[quote=SK in CV][quote=AN]I wasn’t referring to the “come and set up my router” type. I’m talking about come and setup big ERP system. I’ve setup a small scale ERP system before (Microsoft Great Plains). It’s not rocket science. It’s much easier than writing those ERP software. I did that while I was fresh out of college too.
At $400/hr, that equivalent to hiring someone full time and pay them ~$800k/yr. I’m not in IT consulting, so I don’t know, but I’m skeptical about the $400/hr rate since I was in the S/W consulting business. Even at the best of time, a S/W architect can’t fetch anywhere near $400/hr.
I didn’t know IT consulting is more lucrative than S/W consulting. Typical rate today for S/W consulting range for 1.5-2x hourly rate (Wipro type to more high end Teleca type). I’d impress to know that there are people who would pay that much more for IT consultant. Even at the high end of your range, 3.5x hourly pay, your typical Sr. IT is probably making around $40-50/hr., so 3.5x that would be $140-175/hr. That’s a far cry from $400/hr.[/quote]

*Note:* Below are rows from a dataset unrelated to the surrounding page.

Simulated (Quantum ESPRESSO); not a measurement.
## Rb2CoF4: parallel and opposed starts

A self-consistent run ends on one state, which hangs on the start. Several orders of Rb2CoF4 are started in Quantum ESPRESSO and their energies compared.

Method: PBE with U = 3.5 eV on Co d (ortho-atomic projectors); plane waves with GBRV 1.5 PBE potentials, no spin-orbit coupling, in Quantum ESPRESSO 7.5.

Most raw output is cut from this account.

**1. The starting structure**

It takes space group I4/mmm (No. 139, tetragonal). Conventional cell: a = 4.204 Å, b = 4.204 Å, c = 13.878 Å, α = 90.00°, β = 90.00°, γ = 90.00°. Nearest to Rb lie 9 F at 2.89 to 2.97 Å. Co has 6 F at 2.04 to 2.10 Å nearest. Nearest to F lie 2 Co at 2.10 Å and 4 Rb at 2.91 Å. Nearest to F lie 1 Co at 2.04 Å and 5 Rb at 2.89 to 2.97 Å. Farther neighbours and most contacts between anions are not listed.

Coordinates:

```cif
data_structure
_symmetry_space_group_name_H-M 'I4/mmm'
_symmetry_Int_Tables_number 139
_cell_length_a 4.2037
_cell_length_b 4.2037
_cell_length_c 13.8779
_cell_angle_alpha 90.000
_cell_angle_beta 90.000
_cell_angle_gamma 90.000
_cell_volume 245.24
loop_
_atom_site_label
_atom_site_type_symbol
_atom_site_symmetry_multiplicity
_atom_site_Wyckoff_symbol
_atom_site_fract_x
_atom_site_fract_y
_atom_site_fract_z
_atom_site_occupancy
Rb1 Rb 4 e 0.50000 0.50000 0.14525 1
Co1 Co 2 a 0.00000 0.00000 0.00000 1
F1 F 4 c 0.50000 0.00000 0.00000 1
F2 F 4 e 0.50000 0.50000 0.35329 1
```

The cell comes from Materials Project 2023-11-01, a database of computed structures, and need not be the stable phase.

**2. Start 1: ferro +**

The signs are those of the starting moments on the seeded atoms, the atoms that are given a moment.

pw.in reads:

The guys that are doing the installs for the big ERP systems (not GP, which is now MS Dynamics), like Oracle and SAP systems pretty typically bill in the $175-$225 range. The EPM guys that do Hyperion and SAP’s EPM solution tend to be a bit higher. The tech guys related to those installations are $250 at the very low end, up to $400. The $400/hr for the non-tech work is typically for the very esoteric stuff. (like SSM and PCM work) I may have exaggerated a bit, in that for one, there aren’t too many of those guys out there, and second, there isn’t that much work for them. (Literally, there may not be more than a dozen guys in the US that know SAP’s SSM module inside and out.) But that is the standard rate for some firms.
These guys get paid more than $50/hr. Some of them a lot more. I’ve got a contractor I pay $165/hr because he has skills that very few had, and he won’t become an employee. His 1099 was over $300K. he’s being cut loose because of that, but the employees that have acquired his skills have W-2’s >$200K, and they bill at $250+. On the lower side of margin %, but still a high margin $ for the industry.[/quote]
The nice thing about when I use to work for a major EAI integration company was that I had a lot of exposure to a lot of the CRM and ERP systems, because my job was building automation to workflows between these systems. I can tell you although I worked for a competing technology, having experience in these ERP systems + having integration experience with things like Tibco/MQSeries, you could bill out at around $250-300/hr, because not many people at the time knew it. The most lucrative positions were big companies that and a mess of an infrastructure. This rate has fallen somewhat, but the trend has and always been that folks who were “solutions architects” with good knowledge of pre-packaged ERP/CRM and other major backoffice systems and could design the system architecture and walk the talk of non-techie’s often could bill out more so than someone that can “write IT programs, particularly J2EE”…The way most things are going, it’s all about pre-packaged solutions.
There’s a common misconception imho.. Working in I.T. is NOT working in technology. Most likely, you are not working at the bleeding edge, but rather trying to fix sh1t that everyone else created. I.T. is NOT engineering and for the most part not software engineering these days.
Pay can be good if you realize your value is better knowing how to do solutions rather than coding. I.E. you’re better off being a solutions architect versus knowing J2EE/Java/php/name_your_flavor_programing_language in and out. You can find many many people to be the code monkey, but very few people can do a decent job about being a solutions architect. If you find yourself in the coding category, and you’re hired to be a coder, expect to compete with folks in Banglore or the likes who, given a perfectly worded specification and write a module or two for you. You’re probably in the wrong role and you’re probably going to be looking at yoy decline in pay as a result. If you’re in the role of telling people what the solution should be like and finding people to actually write the code to implement your solution, then you’ll do just fine.
If your heart really is about creating the most advanced, breaking technology/innovation hands on coding, work for a real technology company instead of being an I.T. consultant, or create your own products and push them.
It’s for the very reason why I left the I.T./integration business years back and haven’t looked back since. Was tired of spending so much time NOT focusing on technology and on internal bullshit of a companies. I mean, one company I spent years with had a cluster-f of an infrastructure and couldn’t even send out targeted emails on demand because they decided to home-grow an email solution that got so coupled with their ERP system that it couldn’t do anything else but send out email for that ERP system. Could don’t anything related to the web solution and couldn’t do anything for the SAAS offerings. The first thing I did was to help eliminate it and replace it with a SAAS third party system. Heck of a lot cheaper to run, and with guaranteed availability from the third party.. I don’t understand why the company took so long to do it. I mean come on, email has been around for ages.